Legal Question in Wills and Trusts in Georgia
there are four brothers who are to be left 100,000 each at their fathers death. Before this happens two of the brothers die. The other two brothers have now inherited the first two brothers money instead of
passing this money down to the deceased brother's children. By law is there anything that the children of the deceased can do?
2 Answers from Attorneys
Maybe no. Maybe yes. You left out every detail that would possibly enable anyone to answer.
How was this money left? Via will? Pension with designated beneficiaries? Insurance policy? Intestate succession? 401K?
If there was a will, was it left per stirpes or per capita?
Since you left all that out, no one here can possibly answer you. Try re-posting but include all of the above information.
Attorney Ashman is right. Is there a will or not? Your question suggests that the inheritance is in the future and that the brothers died before the person who left the inheritance. In such case, I don't understand why the children of the dead brothers get nothing.
The person who will leave the inheritance can make a new will (if he/she does not have one or if the old will is outdated by virtue of the death of the brothers) or change the beneficiary designations. If the person passed away already, then the question becomes whether the person had a will and whether the two brothers died before the person who made the will (your question suggests they did).
If the assets passed by a beneficiary designated asset, look at that instrument. If this was via will, then look at the will. If the brothers died before the person who made the will (or if they did not live long enough to meet any survivorship requirement) then what, if anything does the will say? Most states have anti-lapse statutes whereby the children of the deceased parent (the brothers) can inherit the parent's share. Some states require the children be lineal descendants of the prson who made the will. I don't know where the person who may have died lived so I cannot cite to the law of a particular state. However, if there was no will then the anti-lapse statute would apply and the property would go to the surviving brothers and the children of the deceased brothers.

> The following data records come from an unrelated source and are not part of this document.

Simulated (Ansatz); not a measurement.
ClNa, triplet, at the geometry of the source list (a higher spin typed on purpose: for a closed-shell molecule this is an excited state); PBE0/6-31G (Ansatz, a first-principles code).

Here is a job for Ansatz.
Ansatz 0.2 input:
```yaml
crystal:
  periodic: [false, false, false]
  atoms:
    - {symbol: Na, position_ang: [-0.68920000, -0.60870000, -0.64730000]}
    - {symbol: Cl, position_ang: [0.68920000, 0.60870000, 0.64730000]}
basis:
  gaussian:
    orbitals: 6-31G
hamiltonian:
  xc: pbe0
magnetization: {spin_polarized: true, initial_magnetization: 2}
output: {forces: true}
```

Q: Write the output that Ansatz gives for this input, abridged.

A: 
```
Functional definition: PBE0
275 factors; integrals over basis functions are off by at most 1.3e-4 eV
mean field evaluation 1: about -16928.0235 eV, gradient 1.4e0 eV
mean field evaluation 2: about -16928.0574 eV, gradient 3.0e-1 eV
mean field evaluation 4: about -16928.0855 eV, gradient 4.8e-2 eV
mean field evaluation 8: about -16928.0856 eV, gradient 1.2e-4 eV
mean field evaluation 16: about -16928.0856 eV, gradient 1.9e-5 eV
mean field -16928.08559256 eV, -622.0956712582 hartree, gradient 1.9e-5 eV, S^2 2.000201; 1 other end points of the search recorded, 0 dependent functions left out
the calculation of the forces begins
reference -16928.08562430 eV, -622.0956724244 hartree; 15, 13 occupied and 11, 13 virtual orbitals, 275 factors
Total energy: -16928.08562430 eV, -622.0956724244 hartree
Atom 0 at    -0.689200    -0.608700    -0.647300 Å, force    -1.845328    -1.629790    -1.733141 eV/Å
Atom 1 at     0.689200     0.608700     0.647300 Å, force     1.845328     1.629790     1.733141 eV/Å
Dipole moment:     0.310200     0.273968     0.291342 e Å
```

If the will used per stirpes language, the children of the dead brothers would also inherit if the will so directs. If the will used per capita language, then they might not. The children definitely would inherit if the will said something like "I leave $100,000 to each of the 4 brothers, but if any of the brothers die, their share shall be qually divided among the surviving brothers." In that case there is nothing that can be done. That was a decision made by the person who drafted the will and it was their choice.